Beyond the Mirror: Liminal Discourses in Petersburg and Poem without a Hero

Colleen McQuillen, Columbia University

Neither Andrej Belyj nor Anna Axmatova is famous as a playwright. However, their respective masterpieces, Petersburg (1916-1922) and Poem without a Hero (1940-1968) display a deep creative, esthetic and philosophical interest in theater and performance. Axmatova dreamt of transforming Poem into a ballet libretto and made several unsuccessful attempts; Belyj, in contrast, did produce a full-length play based on Petersburg entitled Death of a Senator (1925). Even without recourse to Belyj’s dramatic version of the novel or Axmatova’s libretto drafts, we vividly see the writers’ interest in the shaky boundary between reality and non-reality (dream, illusion, fantasy) embodied in theatrical performance. Additionally, their mutual concern with literary self-creation and self-inscription into tradition emerges in both works. 

In this essay, I will use Nietzsche’s ideas on the origins of dramatic performance and Baxtin’s ideas on its semiotic function, both of which are rooted in the Greek Dionysian tradition, to interpret the centrally positioned masquerade ball scenes of each work as moments that reveal the artists’ symbolist construction of the self and reality. These two approaches will enable a cogent reading of the imagery and themes that pervade the works, such as mirrors and masks; the shaky divisions between reality and dream, life and death, present and past; and the relationship of artists to their work and to literary tradition.

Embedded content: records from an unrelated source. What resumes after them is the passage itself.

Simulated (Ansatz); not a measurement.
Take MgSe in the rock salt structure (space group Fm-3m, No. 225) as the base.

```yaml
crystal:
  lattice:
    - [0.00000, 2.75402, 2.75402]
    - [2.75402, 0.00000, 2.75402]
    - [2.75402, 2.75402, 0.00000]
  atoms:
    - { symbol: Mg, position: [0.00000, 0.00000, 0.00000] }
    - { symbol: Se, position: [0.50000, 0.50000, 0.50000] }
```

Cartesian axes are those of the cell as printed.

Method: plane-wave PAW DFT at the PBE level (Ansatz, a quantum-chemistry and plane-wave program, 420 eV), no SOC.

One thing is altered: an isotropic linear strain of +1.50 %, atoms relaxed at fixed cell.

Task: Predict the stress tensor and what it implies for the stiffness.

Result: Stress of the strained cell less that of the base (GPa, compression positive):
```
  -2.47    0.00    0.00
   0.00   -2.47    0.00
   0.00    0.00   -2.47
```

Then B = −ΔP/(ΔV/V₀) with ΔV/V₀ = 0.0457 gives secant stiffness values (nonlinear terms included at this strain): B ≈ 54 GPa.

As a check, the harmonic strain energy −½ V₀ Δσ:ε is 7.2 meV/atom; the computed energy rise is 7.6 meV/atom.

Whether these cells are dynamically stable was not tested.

This paper will also consider how the elements of theatrical performance that interest Axmatova and Belyj (namely, the determinacy and stability of identity, time and space) were undermined to a large extent in the modern era by the ideas of Einstein and Freud. Einstein’s theory of relativity (published in 1906) showed that the “truths” of Newtonian physics were not absolute standards, but instead were relative to the viewpoint of the observer. Freud similarly shook the foundations of intellectual thought by unsettling the belief in an absolute, stable and integrated consciousness. The questioning of “reality” and the despair over language’s inadequacy for expressing this elusive state led to the idea that music as a more truthful, organic means of expression. Nietzsche anticipated this crisis and gave priority to drama precisely because of its origins in the Greek chorus; Baxtin, many years later, read the semiotic system of performance as a type of direct, non-verbal communication which, like Nietzsche’s theater, united the performers with the audience. The theoretical contributions of Nietzsche and Baxtin help us to understand the themes of existential liminality and artistic creation that modern, self-aware writers like Axmatova and Belyj address.